It is an ambition only few can make a reality: quitting your job, seeing the world and coming home retired, free from the working world – all while you’re still young.
That, however, was accomplished by a Canadian couple that had relocated to San Francisco back in 2008.
Travis, an Information Systems degree holder, and his wife Amanda, a chemical engineer, took a series of frugal measures preparing them for an epic trip covering Mexico, Guatemala, El Salvador, Honduras and Costa Rica.
They returned to the US without dreading the first day back at the office, since that day would never come.
Read more to find out how they made it all possible.
Travis and Amanda were never big spenders, and this was partly caused by the lifestyle they experienced growing up.
It was in 2012 when Travis got laid off and took some time before landing his next job.
At that point, a good $350,000 in savings had already provided them with a safety net.

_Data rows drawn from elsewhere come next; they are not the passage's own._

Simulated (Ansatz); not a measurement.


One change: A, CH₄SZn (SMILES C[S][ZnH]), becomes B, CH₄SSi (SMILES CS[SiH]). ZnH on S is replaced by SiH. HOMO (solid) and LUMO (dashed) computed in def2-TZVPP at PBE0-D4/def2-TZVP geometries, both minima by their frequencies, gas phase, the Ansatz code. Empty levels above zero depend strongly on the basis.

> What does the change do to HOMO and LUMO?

Travis, however, started to enjoy unemployed life, and that was when they decided to use Mint, a free budgeting website, to learn what they could do with both their savings and the money they were making in the long run.
The numbers and calculations led to an attractive retirement plan: to get their funds to a million, then limit their yearly living expenses to 4% of their portfolio.
Playing the numbers game
The couple wasn’t just numbers-savvy while using Mint.
They also worked the S&P – which made a staggering growth of 61% from 2012 to 2015 – by stashing cash in Vanguard low-cost index funds.
It certainly helped that their combined earnings were least $200,000 during those years, so things were lining up nicely.
Apart from that, they took steps to avoid costly taxes and other fees.
One way was using what is known as a Roth IRA conversion ladder, which involved transferring money between their traditional and Roth Individual Retirement Accounts each year.
This allowed them to evade the 10% penalty on IRA withdrawals made before the age of 59½.
Choosing non-luxury lodging
It was going to be the adventure of a lifetime – quitting work and getting on a multi-leg journey to Costa Rica.
Did the two rely on their finances for airfare?
Not at all, since they traveled by land the whole way.
They lived about a third of all days on the road without staying at inns or motels, since they didn’t have to.
Travis was able to revamp the Toyota 4Runner, a 15-year old SUV that he and Amanda had bought for $7,500, with a new radiator, new tires and shocks and springs.
He also outfitted the car with a sleeping platform, a fridge and a battery system for charging devices.
On nights that weren’t spent in the vehicle, they were nicely settled in modest Airbnb homes, which enabled them to practice their Spanish and interact with locals.
During a relatively short period from 2012 to 2015, the couple was able to amass the additional 650k needed for the $1M goal.
That entailed major cuts on everyday costs.
Laundry was dried outside the house instead of going in the dryer.
Bikes were ridden to work in place of cars.
Travis and Amanda ended up saving about 65% of their total income, as a result.
As for the trip, upon reaching their last stop, the couple did select comfortable accommodation: a two-bedroom home for $1,000 a month over a five-month lease.
Nevertheless, they kept all other expenses on a tight monthly budget.
Most of their time was spent cooking their own meals, watching howler monkeys on trees, reading, cycling, surfing and exploring the sites.
High-cost tour packages were never on the agenda.
Continuing to plan ahead
Back from their vacation, the couple has embraced early retirement life in Asheville, North Carolina, where they purchased their house for over $250,000.
The city comprises a bustling local art community and popular craft breweries.
Residents get a picturesque view of the Blue Ridge Mountains every day.
Confident they can easily have the place rented out during summers (when they intend to travel some more), the couple feels they chose a perfect home.
They are also preparing to set the basement up for Airbnb lodging to earn extra income.
The one thing they don’t plan, though, is working again anytime soon.
Putting it simply, Travis says, “It’s a chore for me.”